Wonderland.

GEORGIA

The internationally-inspired commander of the dance floor.

Georgia - Singer and commander of the dance floor - Spring 2019

Top SHUSHU/TONG.

Georgia - Singer and commander of the dance floor - Spring 2019
Top SHUSHU/TONG.

Taken from the Summer 2019 issue of Wonderland

There’s a moment in singer-producer Georgia’s “Started Out” when, without warning, you’ll through time and space. It’s the moment when bass groans take over the track, so tangible you can register them in your throat. It’s not long until they give way to panicked alarms, and Georgia’s harmonies howl with all the operatic drama of high priestess, Kate Bush.
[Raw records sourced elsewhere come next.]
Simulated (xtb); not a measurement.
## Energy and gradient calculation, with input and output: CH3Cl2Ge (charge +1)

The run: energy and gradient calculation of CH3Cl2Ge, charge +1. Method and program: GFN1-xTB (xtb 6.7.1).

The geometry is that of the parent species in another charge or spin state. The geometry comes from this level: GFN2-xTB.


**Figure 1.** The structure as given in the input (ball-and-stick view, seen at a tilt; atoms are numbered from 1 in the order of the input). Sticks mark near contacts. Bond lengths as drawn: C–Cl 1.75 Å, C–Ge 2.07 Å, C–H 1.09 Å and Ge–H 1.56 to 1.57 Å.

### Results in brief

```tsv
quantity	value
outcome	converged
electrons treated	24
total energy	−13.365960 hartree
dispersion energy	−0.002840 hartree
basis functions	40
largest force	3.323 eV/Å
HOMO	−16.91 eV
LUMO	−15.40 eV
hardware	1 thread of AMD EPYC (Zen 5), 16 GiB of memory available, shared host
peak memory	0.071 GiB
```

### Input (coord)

It’s an all-consuming moment; an aural experience so intense the other senses cease to matter in those few seconds. Ecstatic isolation is what the London-born artist deals in, with the sound of her forthcoming second album Seeking Thrills forged on club dance floors the world over, where the sound-systems obliterate small talk with BPM.

“The whole record is very inspired by dance music, and the history of it and how it filtered into pop.’ Georgia tells me when we meet during her residency at Golborne Road’s Laylow, not far from her home for the North Londoner. “As a kid I was surrounded by lots of different types of music. Growing up my dad would be playing techno, house… RnB, and pop from the 80s… then also hip hop.” Her mum encouraged the household eclecticism with Joni Mitchell, the Beatles and Led Zeppelin and Georgia was introduced to a sonic universe where she could draw connections between individual artists and their mutual producers and influences.

Top SHUSHU/TONG.

Top SHUSHU/TONG.

“I got fascinated by music and fascinated with how a record is made and that’s lived with me and it’s influenced my education,” she tells me, having studied West African music at the School of Oriental and African Studies. “Listening to Missy Elliot I was like, ‘Wow Timberland and her are adding Indian classical samples or African vocals, how have they done that?’ It’s because they were listening to so-and-so from Nigeria or the West Coast… Then I worked in a record shop after… As a result the music I make is genre-less.”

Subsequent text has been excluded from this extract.